Stablecoin’s Future Is Tied to a 200-Year-Old Past

Stablecoins are promising to be the 21st century’s most exciting innovation in payments technology. But do they have a future as everyday money? The answer may lie in a 200-year-old past.

Speculative interest in crypto assets like Bitcoin and Ether waxes and wanes — this year’s surge is fading fast. But in a separate corner of tokens changing hands on the blockchain, coins pegged to fiat money are on the cusp of steadily growing into a mainstream payment instrument worth trillions of dollars.

Those who believe in that optimistic future and those who disagree often cite the same historical evidence: the free-banking era from 1837 to 1863 when commercial lenders — and even railroads — printed their own banknotes.

In 1863, President Abraham Lincoln established the Office of the Comptroller of the Currency and restricted the power to issue legal tender to chartered national banks under quarterly supervision. This ended the chaos that prevailed when, for example, notes circulated by a lender in Tennessee would be discounted by 20% in Philadelphia. Trust in these loosely supervised IOUs’ purchasing power, in terms of how much gold or silver they could buy, was missing. Counterfeiting was rampant, and nobody could be sure if banks had enough assets to cover their liabilities.

Two centuries later, Tether’s USDT, Circle’s USDC, First Digital’s FDUSD and PayPal’s PYUSD aren’t all that different from the private money in circulation before the American Civil War: They claim their tokens are the exact equivalent of the dollar, but in a paperless form. So how can they have a better fate than their 19th-century predecessors? The key may lie in regulation.

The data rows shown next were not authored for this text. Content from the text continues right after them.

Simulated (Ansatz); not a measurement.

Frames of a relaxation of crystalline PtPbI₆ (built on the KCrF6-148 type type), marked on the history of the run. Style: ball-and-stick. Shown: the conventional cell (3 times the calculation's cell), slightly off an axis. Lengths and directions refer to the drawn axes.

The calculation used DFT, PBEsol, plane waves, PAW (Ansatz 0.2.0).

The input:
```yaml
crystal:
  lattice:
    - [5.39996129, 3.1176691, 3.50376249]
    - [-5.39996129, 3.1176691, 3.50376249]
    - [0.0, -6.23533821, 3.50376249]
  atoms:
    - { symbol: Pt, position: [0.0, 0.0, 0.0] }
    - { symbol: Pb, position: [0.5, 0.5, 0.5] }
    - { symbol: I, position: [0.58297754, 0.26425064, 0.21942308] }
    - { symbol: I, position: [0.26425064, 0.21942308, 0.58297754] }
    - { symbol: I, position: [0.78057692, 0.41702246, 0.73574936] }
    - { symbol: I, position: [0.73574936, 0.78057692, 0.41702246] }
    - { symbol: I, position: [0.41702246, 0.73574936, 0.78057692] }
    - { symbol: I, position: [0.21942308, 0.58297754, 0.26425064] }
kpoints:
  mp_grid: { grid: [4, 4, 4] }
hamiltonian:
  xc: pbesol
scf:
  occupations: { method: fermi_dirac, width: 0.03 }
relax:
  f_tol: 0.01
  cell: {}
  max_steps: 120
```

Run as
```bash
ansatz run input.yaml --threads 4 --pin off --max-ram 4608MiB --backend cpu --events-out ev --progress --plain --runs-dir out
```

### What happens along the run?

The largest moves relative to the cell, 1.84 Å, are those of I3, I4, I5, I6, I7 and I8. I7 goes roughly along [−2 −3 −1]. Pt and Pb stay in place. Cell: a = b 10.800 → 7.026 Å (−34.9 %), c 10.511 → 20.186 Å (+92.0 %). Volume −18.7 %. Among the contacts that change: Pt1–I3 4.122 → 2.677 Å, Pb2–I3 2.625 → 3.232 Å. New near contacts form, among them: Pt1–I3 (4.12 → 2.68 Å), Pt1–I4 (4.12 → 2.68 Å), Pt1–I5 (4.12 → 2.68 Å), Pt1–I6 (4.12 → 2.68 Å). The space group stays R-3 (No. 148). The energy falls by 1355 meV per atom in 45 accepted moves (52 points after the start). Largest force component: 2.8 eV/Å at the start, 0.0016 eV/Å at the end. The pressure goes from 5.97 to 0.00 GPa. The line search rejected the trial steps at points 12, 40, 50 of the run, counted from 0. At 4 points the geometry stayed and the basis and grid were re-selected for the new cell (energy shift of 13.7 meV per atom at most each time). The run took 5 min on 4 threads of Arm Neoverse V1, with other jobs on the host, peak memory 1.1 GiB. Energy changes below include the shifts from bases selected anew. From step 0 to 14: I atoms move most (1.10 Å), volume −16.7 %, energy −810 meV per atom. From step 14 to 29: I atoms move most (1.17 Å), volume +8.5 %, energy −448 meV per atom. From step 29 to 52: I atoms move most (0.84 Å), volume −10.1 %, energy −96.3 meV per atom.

In their 2021 paper, Taming Wildcat Stablecoins, Yale School of Management professor Gary Gorton and former Federal Reserve attorney Jeffery Zhang gave a historical account of just how inefficient paper money was in the 1850s. Merchants would employ professional “detectors.” They would scrutinize every bill presented by the customer to see if was dirty and worn — proof of long and successful circulation — and had small holes, further reassuring their owners that it had been through enough banks where slender pins were used to stack them. People relied on specialized weeklies published in major cities to know the discounts on various payment instruments.